Volume 12 Number 1
Lusts contains some of the same elements that appear in Sophie's Choice, by William Styron: a dark Holocaust shadow, a young writer, a Jewish family, the Southern United States, New York City, mental stress, suicide, some torrid sex, and a retrospective first-person narrative. These elements, however, when combined by Blaise, result in a cryptically spare account of a life, unlike Styron's detailed revelation of Sophie's dreadful secret.
The connection with Sophie's Choice has been made only to place Lusts in context. It is a late fifties story, written as a series of letters. The letters are from the writer-husband of a dead poet to her biographer. Their cumulative effect is not so much to reveal the poet, whose suicide stunned her devoted followers, but rather to illuminate a flawed relationship wherein magnetism replaced understanding and provided only a catalyst to destruction of great creative talent.

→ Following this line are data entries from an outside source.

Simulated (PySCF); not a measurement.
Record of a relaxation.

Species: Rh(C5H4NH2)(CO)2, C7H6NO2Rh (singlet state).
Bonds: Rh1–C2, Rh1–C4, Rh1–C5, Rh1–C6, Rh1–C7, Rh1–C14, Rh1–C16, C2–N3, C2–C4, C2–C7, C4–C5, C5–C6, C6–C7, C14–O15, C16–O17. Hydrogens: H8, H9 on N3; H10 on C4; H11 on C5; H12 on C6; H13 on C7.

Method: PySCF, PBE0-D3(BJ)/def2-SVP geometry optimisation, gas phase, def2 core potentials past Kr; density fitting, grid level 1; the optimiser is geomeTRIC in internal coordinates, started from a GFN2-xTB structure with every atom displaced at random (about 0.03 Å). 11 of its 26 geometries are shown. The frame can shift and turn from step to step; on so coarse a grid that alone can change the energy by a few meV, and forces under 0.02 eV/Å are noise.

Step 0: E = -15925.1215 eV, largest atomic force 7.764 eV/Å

The poet, Rachel, a passionate cosmopolitan Jew, is contrasted sharply against Richard, an aggressive working-class author from Pittsburgh. His dreams have carried him to a posh southern university where he has discovered a talent for writing profitably about his own grim upbringing. Rachel's writing emanates from her reaction to the events of World War II. The couple, therefore, shares no common ground except their marriage, which erodes gradually as they develop their individual literary interests.
The silent partner in the novel is Rosie, the biographer. Through her questions and guidance, Richard is encouraged to tell his version of the story of Rachel's life and death, and the reader gradually learns of the dousing of the couple's lusts for each other and their creative vision. Richard writes from his new home in India, from his new vocation as woodworker, from his new introspective calm. It is this new Richard that Rosie draws to the surface by means of her requests for information about Rachel.
The themes and style developed by Blaise are sophisticated and refined. His prose is spare, made more so by the letter format of the narrative. There are sections for mature readers, integrally bound to the theme, but nonetheless explicit. The book is therefore recommended, for senior students of Canadian literature.
Joan VanSickle Heaton, Sydenham H. S., Sydenham, ON.